This is what I call the cause-wired phenomenon, and it includes online social activism, nonprofit fund raising, wired social entrepreneurship, and political organizing. It overlaps the larger worlds of organized charity and nonprofit groups, of politics and policy organizing, of consumer brands and marketing — even as it changes them. It rides the demographic trends of a younger, super-wired group of active citizens. So far millions of people and groups, big and small, have used social networks to raise money, to push for votes, or to bring attention to some cause that will make the world a better place.

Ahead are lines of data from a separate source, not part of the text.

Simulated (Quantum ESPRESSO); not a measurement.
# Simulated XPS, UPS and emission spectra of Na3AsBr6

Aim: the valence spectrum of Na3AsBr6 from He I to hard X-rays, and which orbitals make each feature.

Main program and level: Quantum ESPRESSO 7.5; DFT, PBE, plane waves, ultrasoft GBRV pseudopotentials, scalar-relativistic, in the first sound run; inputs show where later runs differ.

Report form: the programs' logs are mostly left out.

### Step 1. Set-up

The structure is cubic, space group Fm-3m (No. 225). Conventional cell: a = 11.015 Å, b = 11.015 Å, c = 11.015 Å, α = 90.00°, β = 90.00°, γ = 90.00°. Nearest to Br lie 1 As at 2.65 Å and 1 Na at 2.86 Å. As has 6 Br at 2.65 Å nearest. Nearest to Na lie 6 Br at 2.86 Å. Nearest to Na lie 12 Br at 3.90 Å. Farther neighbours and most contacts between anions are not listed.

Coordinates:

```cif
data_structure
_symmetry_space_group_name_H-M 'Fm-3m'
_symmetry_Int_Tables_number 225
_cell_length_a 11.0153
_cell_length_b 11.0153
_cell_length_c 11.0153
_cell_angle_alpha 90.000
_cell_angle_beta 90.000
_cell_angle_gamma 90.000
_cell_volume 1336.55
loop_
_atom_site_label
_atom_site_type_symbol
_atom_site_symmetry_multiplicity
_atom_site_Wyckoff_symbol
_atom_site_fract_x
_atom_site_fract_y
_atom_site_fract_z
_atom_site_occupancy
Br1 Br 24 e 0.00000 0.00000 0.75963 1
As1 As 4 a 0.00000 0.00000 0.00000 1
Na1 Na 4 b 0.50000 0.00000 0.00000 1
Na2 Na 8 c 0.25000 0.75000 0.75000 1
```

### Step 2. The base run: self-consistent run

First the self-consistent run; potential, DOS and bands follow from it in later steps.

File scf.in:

Those new types of organizations and activists encourage an abandonment of the kind of top-down paternalism that has institutionalized much of mainstream philanthropy. They rely on full access to information, on the public's expectations of openness in transactions, and on the new activists' insistence on expansive public disclosures in political campaigns and government. Donors at even the smallest level of commitment are gaining access to information about the successes or failures of the projects they support, and, on occasion, direct access to the people they seek to help. This doesn't simply lower boundary walls, it destroys them. Groups that understand the new world of connected activism thrive on experimentation and risk; they encourage the flow of capital to projects that may carry the promise of world-changing success, as well as the possibility of failure.
In just the last few years, we've moved to a far more connected Internet. On any given day, I stay in touch with hundreds of people — real friends and Facebook "friends" — and they keep track of me through Facebook, via Twitter, by subscribing to blog feeds or Flickr feeds, or YouTube accounts.
That infrastructure of personal interaction allows for a kind of charitable involvement that is both personal and open to the world, what the microfinance pioneer Susan Davis terms "the philanthropy of you."